Revisiting My First Data Science Project: King County House Prices

One year later, would I be able to clean the data better?

Just about 1 year ago to the day I started on a formal Data Science path at the Flatiron School in the online, part-time Data Science program. The first module of the curriculum covered the basics: learning to use Github and terminal commands, coding in Python and using its many libraries, cleaning data, designing beautiful visualizations and graphs, and creating linear and multi-linear regression models. It was a lot to digest; one instructor described it as drinking from a fire hose! At the end of those first four weeks, our first data science project was assigned. The data set was the King County House Sales, which has 21 columns and over 20,000 rows. It was quite an overwhelming experience for a newbie.

My python skills have come quite a long way and I thought it would be a fun, or at least an interesting, endeavor to revisit the data. Since so much of data science hinges upon competent and thorough cleaning, that is where I started my redo. My personal challenge was to use different coding methods to measure how far I have progressed. This blog will focus on the cleaning of two columns that caused me angst the first time around: square footage of the basement (sqft_basement) and the year a house was renovated (yr_renovation).

The data set has 3 columns that are used to quantify the size of each house: sqft_living, sqft_above, and sqft_basement. In other words, the amount of total living space of a house is equal to the above-ground living space plus the basement living space. I verified this by creating a new column, calc_basement, and populated it with the value calculated by subtracting sqft_above from sqft_living.

The reason I created the new column, calc_basement, was that there were 454 values in sqft_basement assigned to “?” (see line 6). There were no null values. By calculating the size of the basement using the data, the 454 rows with a question mark did not have to be dropped.

Next, I wanted to try out two methods described in an article by DataQuest using NumPy.where() and NumPy.select() to create new columns to showcase the information.

Using the where method, a new column has_basement was created, which indicates if a house has a basement or not. If the value of the calc_basement is zero, False is assigned to has_basement, otherwise, it is True.

The second method was to create a list of conditions and assign basements to a level, depending on the size.

If a basement has a calculated size of less than 300 square feet, it was assigned to level_1 in a new column called basement_size. A basement between 300 and 600 square feet was assigned to level_2 and so on for the other 3 levels.

In my data cleaning last year, I couldn’t figure out an elegant method to deal with unknown values nor did I know about the NumPy built-in functions of where() and select(). I didn’t know what I didn’t know.

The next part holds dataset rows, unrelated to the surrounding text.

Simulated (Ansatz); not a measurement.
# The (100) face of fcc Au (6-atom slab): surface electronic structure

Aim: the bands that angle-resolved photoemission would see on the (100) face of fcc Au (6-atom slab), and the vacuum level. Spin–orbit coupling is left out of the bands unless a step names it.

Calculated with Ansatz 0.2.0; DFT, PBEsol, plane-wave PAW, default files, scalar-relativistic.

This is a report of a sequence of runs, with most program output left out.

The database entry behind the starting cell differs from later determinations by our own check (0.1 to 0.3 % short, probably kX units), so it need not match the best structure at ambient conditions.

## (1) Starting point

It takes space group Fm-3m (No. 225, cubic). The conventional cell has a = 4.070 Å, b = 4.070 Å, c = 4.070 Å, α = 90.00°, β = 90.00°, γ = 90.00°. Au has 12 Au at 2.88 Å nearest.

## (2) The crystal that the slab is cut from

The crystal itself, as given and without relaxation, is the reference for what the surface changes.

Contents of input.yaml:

In the ‘yr_renovated’ column there 3842 null values out of the total 21,597 values, which is 17% of the values and a great deal of data to lose. Additionally, over 17,000 homes had not had a renovation while 744 had renovations. In my cleaning session last year, I dropped the entire column; this year would be different!

My plan was to create a new column called ‘renovation’, replace the null values with “999” in the same ratio as renovation/no-renovation in the data set and then convert the column to True and False. I made use of the Numpy built-in function again and random choice to assign the null values in the correct percentage.

For a result:

These new strategies allowed me to create a cleaner, more accurate data set than last year.